In Paying Attention Father Patrick Griffin continues his reflection series on Considering Consecrated Life
Can you imagine Vincentian History playing out in another fashion?
Let us suppose that it all began in a like manner, but then something changed. We know the story. In the beginning, Vincent de Paul carries out his ministry at Clichy and then goes to work for the de Gondis. His encounter with the peasant at Gannes and his preaching in Folleville happen the same way as we tell the story. In Chatillon, he experiences the generosity of his people in the service of the afflicted family and this leads to the Charities. When he returns to the de Gondis, he takes up the work of preaching the missions and he begins to attract similar minded priests and brothers to himself. Wherever he or his priests go to preach, they establish the Charities for the care of the local people in need. As he begins to work more widely in Paris, he comes to know the generosity of well-established and wealthy women. They become his Ladies of Charity and the basic resource for the service of the poor because of their charitable hearts and their willingness to be guided by his vision. These influential women enable the care of those most marginalized. As it happens, oftentimes, these women send their servants to carry out the actual hands-on ministry. This reality does not correspond with Vincent’s sense of service, but perhaps represents the best that can be done in the current situation. When he meets the competent, and sometimes difficult, Louise de Marillac, together they develop an effective means of responding to the needs of their time through the Charities and the Ladies of Charity.

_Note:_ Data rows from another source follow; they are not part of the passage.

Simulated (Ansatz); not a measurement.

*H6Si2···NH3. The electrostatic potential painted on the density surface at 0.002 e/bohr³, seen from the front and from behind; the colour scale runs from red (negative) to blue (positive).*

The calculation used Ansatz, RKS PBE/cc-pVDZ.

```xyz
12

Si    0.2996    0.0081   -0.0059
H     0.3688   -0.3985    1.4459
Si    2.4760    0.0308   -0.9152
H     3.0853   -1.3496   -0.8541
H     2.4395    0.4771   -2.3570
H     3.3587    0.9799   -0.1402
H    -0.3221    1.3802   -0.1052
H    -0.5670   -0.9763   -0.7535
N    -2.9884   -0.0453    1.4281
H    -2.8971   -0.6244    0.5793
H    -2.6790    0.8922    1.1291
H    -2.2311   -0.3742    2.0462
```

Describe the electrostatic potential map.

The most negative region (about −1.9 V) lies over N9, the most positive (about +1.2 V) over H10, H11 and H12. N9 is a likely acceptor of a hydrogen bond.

We know that Louise, like Vincent, is highly intelligent. She has a good education both in the classical and practical sense. During the serious sickness of her husband, she has her lumière experience at Pentecost. The Spirit offers direction and purpose for her life. At the death of her husband, she draws closer to Vincent and begins to become more and more involved in giving direction to the Charities and in associating with the Ladies of Charity. In these efforts, she discovers the ways to make the best use of her training and education on behalf of the poor.
It does not require a genius of the Vincentian Family to discover what is missing. There is no establishment of the Company of the Daughters of Charity! Vincent tells the Daughters:
“I’ve told you many times, Sisters, that you can be very certain that God is your founder, for I can tell you before Him that in my whole life I never thought of it, and neither, I think, did Mlle. Le Gras.” (VdP, CCD 9. L. 24, p. 192)
We need to take Vincent at his word. Both he and Louise were at a loss as to how to serve the needs of the poor more effectively, given the world in which they lived. They sought for an answer which was under their noses! God’s solution had to walk literally into their presence and make herself known—Marguerite Naseau. For all their intelligence and desire to do good, they needed to be taught by another of less training. Their willingness to pay attention, however, won the day. But, she made the difference.
I love the Gospel stories of the post-resurrection when Mary Magdalene has the opportunity to talk with Jesus, but does not recognize him. He is right there, looking her in the face, but she does not see him because she is looking for something else. Jesus has to call her by name before she allows her eyes to focus on the object of her hope that is only feet away. (We note how, later, the disciples on the road to Emmaus have a similar experience.)
One can imagine how often Vincent and Louise saw these strong, young countrywomen on their journeys and in the villages, but the saintly duo never made the connection with the very ministry which they sought to accomplish. Marguerite needed to introduce herself to them and explain how she could be the very solution which they sought. One can imagine a cartoon in which a light bulb lit up above the heads of our Founders! Do you think that Vincent thought back to this first encounter when he spoke about the foundation of the Company being the work of God alone?
The Vincentian Family needs to continue to pay attention to the wisdom which surrounds us and particularly which arrives from places where we (perhaps in our pride, perhaps in our distraction) are not prepared to recognize it. Those with whom and for whom we minister have much to teach us. The circumstances of our times and lives can be the ways in which the Lord points out the path to better and more collaborative service. In these matters, Marguerite may be our inspiration. This attentiveness could be the difference which changes our history.